Probing superconducting order in overdoped Ca$_{x}$Y$_{1-x}$Ba$_{2}$Cu$_{3}$O$_{7}$ by neutron diffraction measurements of the vortex lattice

TL;DR

This study uses neutron scattering to investigate how calcium doping affects the vortex lattice and superconducting properties in overdoped cuprates, revealing that the d-wave gap symmetry remains unchanged despite doping-induced disorder.

Contribution

It provides new insights into the vortex lattice structure and superconducting gap symmetry in overdoped Ca-Y-Ba-Cu-O, highlighting the effects of doping on vortex behavior and pairing symmetry.

Findings

Vortex lattice transitions shift to lower fields with doping.

The d-wave superconducting gap symmetry persists despite doping.
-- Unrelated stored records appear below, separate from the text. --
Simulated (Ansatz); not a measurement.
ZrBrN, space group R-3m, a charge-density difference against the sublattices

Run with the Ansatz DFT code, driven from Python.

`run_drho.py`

Evidence of Pauli paramagnetic effects in high-field vortex behavior.

Abstract

We present small angle neutron scattering studies of the magnetic vortex lattice (VL) in Ca$_{0.04}$Y$_{0.96}$Ba$_{2}$Cu$_{3}$O$_{7}$ up to a field of 16.7 T, and Ca$_{0.15}$Y$_{0.85}$Ba$_{2}$Cu$_{3}$O$_{7}$ up to 25 T. We find that the series of vortex lattice structure transitions have shifted down in field relative to those reported for the undoped compound. We attribute this mainly to the weakening of the 1-D superconductivity in the Cu-O chains by the disorder introduced by doping. The hole doping by calcium is also expected to alter the Fermi velocity and it reduces the upper critical field of the system. The high-field structure of the vortex lattice is similar to recent measurements on the parent compound in fields of 25~T, which indicates that the fundamental \textit{d}-wave nature of the superconducting gap is unchanged by calcium doping. This is corroborated by the temperature dependence of the VL form factor which also shows the same \textit{d}-wave behaviour as observed in other cuprates. We also find evidence of Pauli paramagnetic effects in the field dependence of the VL form factor.